Now, as the second round of talks began on Monday in the Mexican capital, experts have questioned how the government’s apparent misstep will affect the prospect of ending decades of armed conflict in Colombia and how reliable any potential ceasefires will be going forward.
“Expectations in affected communities were sky-high after [last year’s] elections,” which brought Petro to power, said Kyle Johnson, co-founder of the Conflict Responses Foundation, which studies armed conflict and peacebuilding in Colombia.
“But now we’re starting to see doubt,” he told Al Jazeera. “Residents in militarised conflict areas ask, ‘If there is a ceasefire, why are there still soldiers and tanks in my community?”
Violence in Colombia has risen in recent years, particularly in rural areas, despite a 2016 peace accord that saw members of the Revolutionary Armed Forces of Colombia (FARC) rebel group lay down their weapons after decades of conflict.
Petro, a former rebel fighter who took office in August, promised on the campaign trail to move away from the militarised strategies of previous Colombian administrations, which seemed to have only exacerbated the violence.
He also pledged to engage all criminal groups in direct negotiations with the goal of reaching disarmament agreements, a plan he calls “total peace”.

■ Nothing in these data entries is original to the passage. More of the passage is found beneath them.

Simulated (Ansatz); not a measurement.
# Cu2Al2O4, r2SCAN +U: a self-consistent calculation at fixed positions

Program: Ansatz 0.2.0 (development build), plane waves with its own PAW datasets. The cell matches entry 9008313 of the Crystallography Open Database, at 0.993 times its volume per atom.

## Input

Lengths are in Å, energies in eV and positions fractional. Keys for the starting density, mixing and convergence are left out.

The government said this month that it has reached informal ceasefires with four armed groups: the Gaitanista Self-Defence Forces, which the state calls “Clan del Golfo”; two FARC dissident groups that rejected the 2016 peace deal, Segunda Marquetalia and Estado Mayor; and a paramilitary group on the Caribbean coast called the Self-Defence Conquistadors of the Sierra Nevada.
But heading into the new round of talks between Bogota and the ELN, which is believed to have 3,000 to 5,000 members, recent statements have reflected ongoing tensions between the two sides.
“It seems that ‘total peace’ is being compromised by other business,” Antonio Garcia, a high-ranking ELN commander, said in a series of tweets on February 6. “The peace process cannot be used as an ‘umbrella’ for other issues,” he said, referring to government ceasefire declarations that the ELN has described as motivated by political ambitions.
“The government has not been in tune with what was agreed to at the [negotiating] table,” Garcia said.
The rebel leader also rejected the government’s classification of the ELN as an organised armed group, which puts it in the same category as the non-political, narco-trafficking groups that are also negotiating long-term peace deals with Bogota.
Otty Patino, the Colombian government’s chief negotiator, responded to the criticism at a news conference the next day, saying Garcia had “not understood the significance of what total peace is”.
“There are different procedures for the different [armed groups] and the ELN,” Patino said.
Experts say the comments illustrate the pitfalls that Bogota faces in holding simultaneous talks with multiple armed groups, many of whom are in open conflict with one another.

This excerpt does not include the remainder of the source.